If the figures presented in the article conflict with a pre-held negative personal bias towards SFMM, then that is just the way it goes.
It's not a negative personal bias. There just isn't any way to make the math work out. Let's say Magic Mountain has an operating margin of 33%---that's 1/3 higher than even the most successful theme park operators, mind you. They drew 2.8M guests---that's believed to be factually accurate. To have made $50M last year, those guests would have to spend an average of $53.50 per person---almost double the average per capita spending chain-wide. So, Magic Mountain must be VASTLY more efficient than not only the average Six Flags park, but ANY amusement park. But, it must also be VASTLY more capable at separating guests from their money than the average Six Flags park ($32 and change per cap in '05) or the average Cedar Fair park ($37.68).
Of course, it is possible that Magic Mountain is both wildly efficient and wildly successful at getting guests to part with money. However, if that were really the case, I'm not so sure Shapiro would be so excited to try to sell the thing.
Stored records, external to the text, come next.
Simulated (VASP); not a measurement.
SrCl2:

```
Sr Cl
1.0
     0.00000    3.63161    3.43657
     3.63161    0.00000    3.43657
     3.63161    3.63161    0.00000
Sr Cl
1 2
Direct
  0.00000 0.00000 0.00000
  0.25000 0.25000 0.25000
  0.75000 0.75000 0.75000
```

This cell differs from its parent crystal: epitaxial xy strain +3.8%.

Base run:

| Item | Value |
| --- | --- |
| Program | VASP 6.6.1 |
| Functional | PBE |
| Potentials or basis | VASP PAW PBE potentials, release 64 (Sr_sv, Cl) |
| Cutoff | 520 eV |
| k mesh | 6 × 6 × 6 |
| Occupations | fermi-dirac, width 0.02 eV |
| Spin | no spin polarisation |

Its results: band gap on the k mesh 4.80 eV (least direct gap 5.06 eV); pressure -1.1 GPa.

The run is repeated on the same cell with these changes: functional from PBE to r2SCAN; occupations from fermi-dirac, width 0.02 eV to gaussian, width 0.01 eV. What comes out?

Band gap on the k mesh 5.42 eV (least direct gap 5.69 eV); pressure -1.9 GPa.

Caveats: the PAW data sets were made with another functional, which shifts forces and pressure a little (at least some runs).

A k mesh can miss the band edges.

I am biased, but I'm biased in favor of math. In this case, the math doesn't work. If you'd like to correct my math, or the underlying assumptions, feel free, but accusing me of bias just isn't going to wash. As further evidence of my "bias", feel free to read the Six Flags Survey thread---in which I *defend* the reports of increased customer satisfaction at Six Flags parks in general, and Magic Mountain in particular.
So, again, nice try, but it's not going to stick. If you'd like to debate the truth of the number, feel free. If you want to resort to ad hominem attacks, that's your business, but the rest of us see them for what they are.